Micro-Optimizing KVM VM-Exits
Background on VM-Exits
KVM (Kernel-based Virtual Machine) is the Linux kernel module that allows a host to run virtualized guests (Linux, Windows, etc). The KVM “guest execution loop”, with QEMU (the open source emulator and virtualizer) as its user space, is roughly as follows: QEMU issues the ioctl(), KVM_RUN, to tell KVM to prepare to enter the CPU’s “Guest Mode” – a special processor mode which allows guest code to safely run directly on the physical CPU. The guest code, which is inside a “jail” and thus cannot interfere with the rest of the system, keeps running on the hardware until it encounters a request it cannot handle. Then the processor gives the control back (referred to as “VM-Exit”) either to kernel space, or to the user space to handle the request. Once the request is handled, native execution of guest code on the processor resumes again. And the loop goes on.
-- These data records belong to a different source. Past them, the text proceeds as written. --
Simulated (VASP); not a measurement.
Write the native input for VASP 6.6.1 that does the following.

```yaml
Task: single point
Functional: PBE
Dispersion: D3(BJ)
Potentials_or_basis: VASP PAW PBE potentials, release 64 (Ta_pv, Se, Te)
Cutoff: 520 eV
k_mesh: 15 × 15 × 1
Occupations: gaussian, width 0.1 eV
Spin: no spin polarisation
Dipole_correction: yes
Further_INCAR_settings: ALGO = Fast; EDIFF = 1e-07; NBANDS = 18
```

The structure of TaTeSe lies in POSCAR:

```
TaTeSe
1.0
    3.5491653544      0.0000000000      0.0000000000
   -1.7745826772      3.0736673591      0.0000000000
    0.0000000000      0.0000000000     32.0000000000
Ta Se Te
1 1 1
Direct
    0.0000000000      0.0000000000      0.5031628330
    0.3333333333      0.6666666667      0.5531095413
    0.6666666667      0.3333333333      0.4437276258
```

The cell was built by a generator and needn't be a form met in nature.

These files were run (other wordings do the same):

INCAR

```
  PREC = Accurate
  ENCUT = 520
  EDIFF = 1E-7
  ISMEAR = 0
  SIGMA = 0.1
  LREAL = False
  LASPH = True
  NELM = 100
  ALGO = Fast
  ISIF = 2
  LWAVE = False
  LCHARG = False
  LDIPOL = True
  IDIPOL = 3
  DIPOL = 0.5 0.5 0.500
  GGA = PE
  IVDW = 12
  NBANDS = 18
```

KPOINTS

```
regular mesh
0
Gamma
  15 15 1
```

There are dozens of reasons for VM-Exits (Intel’s Software Developer Manual outlines 64 “Basic Exit Reasons”). For example, when a guest needs to emulate the CPUID instruction, it causes a “light-weight exit” to kernel space, because CPUID (among a few others) is emulated in the kernel itself, for performance reasons. But when the kernel cannot handle a request, e.g. to emulate certain hardware, it results in a “heavy-weight exit” to QEMU, to perform the emulation. These VM-Exits and subsequent re-entries (“VM-Enters”), even the light-weight ones, can be expensive. What can be done about it?
Guest workloads that are hard to virtualize
At the 2019 edition of the KVM Forum in Lyon, kernel developer Andrea Arcangeli addressed the kernel part of minimizing VM-Exits.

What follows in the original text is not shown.